According to Wikipedia (which is a bad source, I know) A neural network is comprised of
An input layer of A neurons
Multiple (B) Hidden layers each comprised of C neurons.
An output layer of "D" neurons.
I understand what does input and output layers mean.
My question is how to determine an optimal amount of layers and neuron-per-layer?
- What is the advantage/disadvantage of a increasing "B"?
- What is the advantage/disadvantage of a increasing "C"?
- What is the difference between increasing "B" vs. "C"?
Is it only the amount of time (limits of processing power) or will making the network deeper limit quality of results and should I focus more on depth (more layers) or on breadth (more neurons per layer)?
The number of layers/nodes depends on the classification task and what you expect of the NN. Theoretically, if you have a linearly separable function/decision (e.g the boolean AND function), 1 layer (i.e only the input layer with no hidden layer) will be able to form a hyperplane and would be enough. If your function isn't linearly separable (e.g the boolean XOR), then you need hidden layers.
With 1 hidden layer, you can form any, possibly unbounded convex region. Any bounded continuous function with a finite mapping can be represented. More on that here.
2 hidden layers, on the other hand, are capable of representing arbitrarily complex decision boundaries. The only limitation is the number of nodes. In a typical 2-hidden layer network, first layer computes the regions and the second layer computes an AND operation (one for each hypercube). Lastly, the output layer computes an OR operation.
According to Kolmogorov's Theorem, all functions can be learned by a 2-hidden layer network and you never ever need more than 2 hidden layers. However, in practice, 1-hidden-layer almost always does the work.
In summary, fix B=0 for linearly separable functions and B=1 for everything else.
As for C and the relationship of B and C, have a look The Number of Hidden Layers. It provides general information and mentions underfitting, overfitting.
The author suggests one of the following as a rule of thumb:
Answer 1. One Layer will model most of the problems OR at max two layers can be used.

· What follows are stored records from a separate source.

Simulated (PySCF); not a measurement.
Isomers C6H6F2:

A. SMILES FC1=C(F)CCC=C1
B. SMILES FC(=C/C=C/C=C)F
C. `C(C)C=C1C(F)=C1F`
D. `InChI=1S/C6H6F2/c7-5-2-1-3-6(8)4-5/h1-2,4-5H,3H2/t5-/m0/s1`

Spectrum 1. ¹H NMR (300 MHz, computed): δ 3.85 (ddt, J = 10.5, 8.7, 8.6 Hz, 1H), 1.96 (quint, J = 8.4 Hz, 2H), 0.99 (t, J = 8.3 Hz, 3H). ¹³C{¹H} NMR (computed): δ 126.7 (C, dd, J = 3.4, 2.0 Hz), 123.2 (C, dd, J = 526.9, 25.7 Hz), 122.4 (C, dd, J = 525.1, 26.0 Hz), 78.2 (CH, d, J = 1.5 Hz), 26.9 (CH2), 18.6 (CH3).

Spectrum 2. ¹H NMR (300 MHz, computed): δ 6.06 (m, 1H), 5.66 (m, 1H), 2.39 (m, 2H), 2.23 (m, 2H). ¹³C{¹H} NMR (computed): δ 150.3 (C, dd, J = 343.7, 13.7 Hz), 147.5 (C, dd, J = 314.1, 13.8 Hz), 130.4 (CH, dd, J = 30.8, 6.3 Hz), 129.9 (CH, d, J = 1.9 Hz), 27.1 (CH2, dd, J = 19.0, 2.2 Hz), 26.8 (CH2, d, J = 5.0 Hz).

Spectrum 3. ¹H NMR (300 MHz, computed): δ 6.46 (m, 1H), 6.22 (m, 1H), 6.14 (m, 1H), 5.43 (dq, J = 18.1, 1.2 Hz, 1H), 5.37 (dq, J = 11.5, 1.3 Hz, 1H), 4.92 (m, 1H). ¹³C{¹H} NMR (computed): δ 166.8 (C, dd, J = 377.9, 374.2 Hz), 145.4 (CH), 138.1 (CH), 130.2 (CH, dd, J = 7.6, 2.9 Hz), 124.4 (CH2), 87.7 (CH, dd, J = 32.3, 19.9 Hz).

Answer 2. If an inadequate number of neurons are used, the network will be unable to model complex data, and the resulting fit will be poor. If too many neurons are used, the training time may become excessively long, and, worse, the network may over fit the data. When overfitting $ occurs, the network will begin to model random noise in the data. The result is that the model fits the training data extremely well, but it generalizes poorly to new, unseen data. Validation must be used to test for this.
$ What is overfitting?
In statistics, overfitting occurs when a statistical model describes random error or noise instead of the underlying relationship. Overfitting generally occurs when a model is excessively complex, such as having too many parameters relative to the number of observations. A model which has been overfit will generally have poor predictive performance, as it can exaggerate minor fluctuations in the data. The concept of overfitting is important in machine learning. Usually a learning algorithm is trained using some set of training examples, i.e. exemplary situations for which the desired output is known. The learner is assumed to reach a state where it will also be able to predict the correct output for other examples, thus generalizing to situations not presented during training (based on its inductive bias). However, especially in cases where learning was performed too long or where training examples are rare, the learner may adjust to very specific random features of the training data, that have no causal relation to the target function. In this process of overfitting, the performance on the training examples still increases while the performance on unseen data becomes worse.
Answer 3. Read Answer 1 & 2.
Supervised Learning article on wikipedia (http://en.wikipedia.org/wiki/Supervised_learning) will give you more insight on what are the factors which are relly important with respect to any supervised learning system including Neural Netowrks. The article talks about Dimensionality of Input Space, Amount of training data, Noise etc.